Generational Grafting Point

Peter Rukavina

As Reinvented slowly becomes a tenant and officemate of silverorange, the “you guys are so young” and “you guys are so old” comparisons are in danger of getting tired (who wants to feel young or old enough to have it be worthy of special mention every day anyway?). To the extent that we might have to ban all such discussion shortly.

However please beg my indulgence on a related matter, and that is that I have found the pop cultural grafting point that separates my world from theirs, and it is Remington Steele.

This program aired on ABC from 1982 to 1987. Which were my prime teenage television watching years. My new colleagues were, by my calculations, in early elementary school at the time, presumably well early of the Remingston Steele demographic.

I know all this because at the big blogger orgy on Thursday, I made a sarcastic suggestion that I would simply hang a sign and maintain an office at 84 Fitzroy St., but never actually go there. “Sort of like Remingston Steele,” I said.

The reaction to which was some combination of blank stares and empty looks.

The conceit of Remingston Steele was that Laura Holt, played by Stephanie Zimbalist, was a female detective who found herself in need of a male “front” to attract business. So she hired a British gadabout, played by Pierce Brosnan (revently of James Bond fame) to play the role of her boss, Remington Steele.

Not deep drama, I admit. Somewhere south of Hill St. Blues and north of Wonder Woman. But I was a fan. To the extent that my friend Chris Nicolson and I used to watch episodes again that he had taped on his VCR (he had a rather complete collection).

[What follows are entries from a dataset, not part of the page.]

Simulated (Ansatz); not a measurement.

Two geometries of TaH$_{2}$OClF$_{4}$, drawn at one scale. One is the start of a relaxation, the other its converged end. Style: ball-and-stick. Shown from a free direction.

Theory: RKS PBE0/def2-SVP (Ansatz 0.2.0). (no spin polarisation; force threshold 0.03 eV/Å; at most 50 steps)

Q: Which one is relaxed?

Two or three years later, the young lads would be 11 or 12, and our demographic would sync up a little more, and after that our pop culture Venn diagrams intersect more fully. Though never completely, as I discovered when I revealed my amazement that all video games in arcades are now killer death games and recalled fondly the days of Tron; that revelation was revealed more with disdain than bewilderment.

Tron… those were the days.

Comments

Submitted by Steven Garrity on

Permalink

My blank stare was that obvious? I thought my phone smile and laugh had me covered.

Submitted by Peter Rukavina on

Permalink

You had me thinking you had a special phone smile, a notion that I actually found quite delightful. Or creepy, I suppose.

Submitted by Alan on

Permalink

But did they admit they were addicted to an updated Tron game about a year and a half ago? Motorcycles on a grid cutting each other off a high speed 90 degree angles.

What really burns their asses is telling them they don’t really get Coupland as they missed the Cold War and nuclear fear. At least nuclear fear turns out to be good for something.

Submitted by Steven Garrity on

Permalink

I’m not sure we don’t get Coupland - we are Microserfs. That book resonated with me so much that it was creepy. His latest, Hey Nostradamus is as pertinent to our generation as any - even those younger than us - as it deals with a mass school shooting (amazing book, btw).

And who needs nuclear fear when we have terrorism.

Oh, and we are all old enough that we all love the CBC - that’s gotta be bridging some kind of gap.

Submitted by Alan on

Permalink

I wasn’t saying so much that you don’t get it is that older farts can hold out you don’t get it. Plausible but utterly empty dismissiveness is one tactic in any generation gap relationship not to be sniffed at.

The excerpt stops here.